Morgan Stanley has shifted its view on Affirm Holdings Inc (NASDAQ:AFRM), moving the stock from Overweight to Equal-weight and taking it off the bank's top pick roster. The change reflects the firm's assessment that the market now appropriately values the company's progress, and that the recent rebound in the share price has narrowed upside relative to risk.
The investment bank left its $79 price target intact. That target equates to roughly 23 times Morgan Stanley's fiscal year 2028 GAAP earnings per share estimate of $3.37. Separately, the firm noted the stock currently trades at about 22 times the FY28 GAAP EPS projection, compared with an implied 21 times multiple when the firm issued its prior outlook in February.
Analysts at Morgan Stanley increased their FY28 GAAP EPS estimate to $3.37 from $2.95 in early February, a rise of 14 percent. The firm highlighted that many of the uncertainties that prompted an earlier upgrade have been largely addressed. Specifically, it pointed to improved durability in gross merchandise volume (GMV), successful execution on funding, stronger credit performance and more stable unit economics.
Those operational improvements fed into Morgan Stanley's conclusion that the company's risk/reward profile is now more balanced. The brokerage identified three central drivers behind this reassessment: the resolution of questions around growth durability, demonstrated funding and credit execution, and diminished worries over unit economics. Importantly, the bank emphasized that the change in recommendation is a valuation-driven decision rather than an expression of structural doubt about the business model.
Management, Morgan Stanley said, remains best-in-class and buy now, pay later (BNPL) continues to win share, according to the firm's note. At the same time, the bank cautioned that investors are likely to assign a through-the-cycle multiple nearer to 20 times earnings, meaning that continued upward movement in the stock will require meaningful incremental earnings revisions to sustain investor sponsorship.
Market action and peer analyst coverage showed additional signs of confidence in Affirm's trajectory. The company agreed a renewed and expanded forward-flow arrangement with CPP Investments that will see $1.7 billion committed to purchasing the firm's installment loans. Following operational updates and market moves, Susquehanna and Compass Point increased their price targets for the company, while William Blair maintained an Outperform rating.

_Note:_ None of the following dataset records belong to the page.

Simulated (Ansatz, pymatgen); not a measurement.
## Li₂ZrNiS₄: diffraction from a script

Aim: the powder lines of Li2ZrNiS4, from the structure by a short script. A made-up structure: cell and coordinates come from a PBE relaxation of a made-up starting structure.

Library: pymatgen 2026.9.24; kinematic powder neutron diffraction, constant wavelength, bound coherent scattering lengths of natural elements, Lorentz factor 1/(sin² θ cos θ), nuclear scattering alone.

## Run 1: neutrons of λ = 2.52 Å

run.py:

While the bank's tone toward Affirm has become more neutral from an investment recommendation standpoint, the underlying message is that many of the operational risks that weighed on the name earlier have eased. The change highlights the interplay between tangible business progress and market-implied valuation, underscoring that improved fundamentals do not automatically translate into a buy recommendation when prices have already moved materially.
Key points
- Morgan Stanley downgraded Affirm from Overweight to Equal-weight and removed it from its top pick list due to valuation after a sizable rally.
- The firm kept a $79 price target, implying roughly 23 times FY28 GAAP EPS of $3.37, and raised its FY28 EPS estimate by 14% from early February levels.
- Operational concerns around GMV durability, funding execution, credit performance and unit economics have largely been resolved, according to the bank.
Risks / uncertainties
- Valuation sensitivity - investors assigning a lower through-the-cycle multiple (near 20x) could limit upside absent further earnings revisions.
- Dependency on continued funding execution and credit performance to support further upward revisions to earnings estimates.